Space is O(V) for the recursion stack plus O(V + E) for the adjacency list. On graphs with deep DFS paths, stack overflow is a real concern in Python (default recursion limit is 1,000, which is not a lot when your graph has 10,000 nodes). Switch to iterative DFS or Kahn's in those cases.

Union-Find runs in O(E * α(V)) time, where α is the inverse Ackermann function. Effectively O(E) in practice. Space is O(V) for the parent array.

For large graphs, Kahn's iterative BFS is usually the safer choice in an interview. "I'm using Kahn's to avoid potential recursion depth issues" is the kind of thing that gets written down in your feedback.

Graph Cycle Detection in Coding Interviews

Topological sort fails on cyclic graphs. Any problem involving task dependencies, build orders, course prerequisites, or event sequencing implicitly requires a DAG. The question "does a valid ordering exist?" is cycle detection. LeetCode 207 (Course Schedule) is the canonical version. LeetCode 210 (Course Schedule II) asks you to also produce the ordering. Both reduce to: detect a cycle, then run topological sort if none found. For a full treatment of topological sort, see the topological sort interview guide. For the definition of a DAG, see what is a directed acyclic graph.

Negative-weight cycles break shortest path algorithms. A negative-weight cycle lets you loop forever and keep decreasing your total path cost. Bellman-Ford can detect these: if you can still relax an edge after V-1 iterations, a negative-weight cycle exists. See negative weight cycles for the full breakdown.

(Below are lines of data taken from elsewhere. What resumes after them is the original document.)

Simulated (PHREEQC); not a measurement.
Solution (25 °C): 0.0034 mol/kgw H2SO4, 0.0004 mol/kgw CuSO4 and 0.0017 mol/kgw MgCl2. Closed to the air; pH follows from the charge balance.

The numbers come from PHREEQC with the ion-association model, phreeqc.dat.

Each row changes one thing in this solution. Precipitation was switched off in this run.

Linked list cycle detection is the same problem. A linked list is a directed graph where each node has exactly one outgoing edge. Floyd's fast-and-slow pointer algorithm is cycle detection on this restricted graph. The proof of correctness relies on the same mathematical properties as DFS back-edge detection, just with O(1) space instead of O(n). See Floyd's cycle detection algorithm.

Redundant Connection (LeetCode 684). Given edges that form a tree plus one extra, find the redundant edge. Solution: Union-Find, find the first edge that connects two already-connected vertices.

Graph Valid Tree (LeetCode 261). A connected graph with n nodes and exactly n-1 edges that contains no cycle is a tree. Both conditions are checkable with the techniques above.

A large category of interview problems reduces to "is this graph a DAG or not." Recognizing the mapping saves you from building a more complex solution than the problem needs. It also saves you from spending the first 10 minutes building a union-find when the problem secretly wanted DFS.

Two Bugs That Cost People Offers

Bug 1: Using visited instead of in_stack for directed graphs. In a directed graph, seeing an already-visited node during DFS does not mean you found a cycle. Two separate paths can both reach the same node. A cycle requires that node to be currently in your active path. Using a simple boolean visited fires false positives on cross edges and forward edges.

# Wrong for directed graphs
if visited[neighbor]:
    return True  # fires on cross edges too

# Correct
if color[neighbor] == 1:  # gray = currently in stack
    return True

Bug 2: Forgetting the parent check for undirected graphs. Skip neighbor != parent and the edge you just traversed immediately looks like a back edge. Every single edge triggers a false positive. Your function returns True on a graph with two nodes and one edge. Your interviewer writes something down.

Both bugs produce code that compiles, runs, and returns wrong answers. Consistently. The worst kind of wrong. If your cycle detection returns True on a graph you know is acyclic, check these two before you start doubting the laws of graph theory.

If you want to practice explaining this under time pressure while an interviewer stares at you, SpaceComplexity runs voice-based mock DSA interviews with rubric-based feedback on exactly this kind of problem.

What to Remember

A cycle is a path that starts and ends at the same vertex without reusing edges
Undirected cycles require 3+ distinct vertices; directed cycles can be two nodes pointing at each other
Undirected detection: DFS with parent tracking, or Union-Find
Directed detection: DFS with three-color marking (white/gray/black), or Kahn's BFS
Both DFS approaches run in O(V+E) time, O(V) space
Cycles invalidate topological sort, break shortest paths with negative-weight cycles, and appear in linked list and connectivity problems
The bug: wrong algorithm for the graph type